Subject: Re: Aggregate
From: David Carlisle <davidc@xxxxxxxxx>
Date: Thu, 16 Nov 2000 12:40:29 GMT
n squared recursive
> 1. how can you assess an algorithm to determine its 0(n*)-ness?

In general it's hard.
But for the kind of simple sorting algorithms shown here it's normally
fairly easy, and in any case the complexity of sorting algorithms is
fairly extensively studied and so the complexity of just about any
algorithm you might want to use is listed in "appropriate" books:-)

> OK. I think my problem lies in the fact that I have never understood
> what 0(n-squared) and so on actually means. 

O(n^x) means that the time taken to get the answer is proportional to
the x-th power of the size of the input.

some algorithms are constant time:

returning the first element of a list for example.
Although if badly implemented (so it reads the whole list) then it is
linear time (O(n)) as you have to make one pass through the list.
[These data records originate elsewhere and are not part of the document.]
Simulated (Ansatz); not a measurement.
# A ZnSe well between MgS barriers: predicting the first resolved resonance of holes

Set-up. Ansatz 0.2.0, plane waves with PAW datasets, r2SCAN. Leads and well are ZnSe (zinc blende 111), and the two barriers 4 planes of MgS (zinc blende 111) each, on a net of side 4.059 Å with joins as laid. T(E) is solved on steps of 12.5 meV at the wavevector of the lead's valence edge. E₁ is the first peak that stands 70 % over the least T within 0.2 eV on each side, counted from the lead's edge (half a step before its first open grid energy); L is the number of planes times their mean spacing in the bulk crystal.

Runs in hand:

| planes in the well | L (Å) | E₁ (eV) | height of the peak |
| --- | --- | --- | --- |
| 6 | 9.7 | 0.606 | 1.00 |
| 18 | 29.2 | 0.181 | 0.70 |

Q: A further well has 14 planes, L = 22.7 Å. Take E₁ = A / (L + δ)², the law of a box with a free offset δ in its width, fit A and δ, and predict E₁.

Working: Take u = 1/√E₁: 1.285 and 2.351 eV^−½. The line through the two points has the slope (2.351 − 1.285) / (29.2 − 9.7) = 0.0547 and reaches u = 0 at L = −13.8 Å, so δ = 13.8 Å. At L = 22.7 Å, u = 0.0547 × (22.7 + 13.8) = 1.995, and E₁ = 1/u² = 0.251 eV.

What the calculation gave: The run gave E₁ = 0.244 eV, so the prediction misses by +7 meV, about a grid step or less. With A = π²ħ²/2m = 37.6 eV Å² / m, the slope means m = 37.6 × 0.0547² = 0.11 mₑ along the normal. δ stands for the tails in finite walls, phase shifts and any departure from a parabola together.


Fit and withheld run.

Finding the maximum element is linear, you _have_ to make a pass through
all elements of the list to find the largest, so unlike the first case
there isn't an improvement you can make here. This shows that there are
two rather different things the complexity of the algorithm used in the
implementation and the theoretical "best" complexity possible to solve
the problem.

Also note that this is essentially "limiting behaviour" for large data
sets. If you have a simple algorithm that is O(n^2) (so takes four times
as long given twice as much data) this might be faster in practice than 
an O(n log n) algotithm if the "faster" algorithm requires setting up
complicated data structures that for simple cases take longer to set up
than to use.

so finding the maximum element is at best O(n) You make one pass
through the list, each time carrying the largest-so-far with you until
you get to the end. That's what the recursive walk through the node set
does.

Sorting the entire list and then taking the last element depends on the
complexity of the sorting algorithm used but  it must be slower than
linear and should be not as slow as n-squared). This might end up being
quicker if the system has some optimisations for xsl:sort that it would
lose in the "by hand" recursion. But in the end the better complexity
will win.


    n   n log n    n * n

    1      0          1
    2      2          4
   10     10        100
  100    200      10000
 1000    300    1000000
10000   4000  100000000

so, if you are using an n-squared algorithm when you could be using an
order n one, for lists of 10 or so the "theoretical" cost is that it
should be 10 times slower, but with bigger setup costs and trick
compiler optimisations it might end up being faster.
But if your lists are 10000 long then the basic cost of the 
algorithm is that it is going to take you 10000 times longer, and
chances are startup costs are going to be insignificant.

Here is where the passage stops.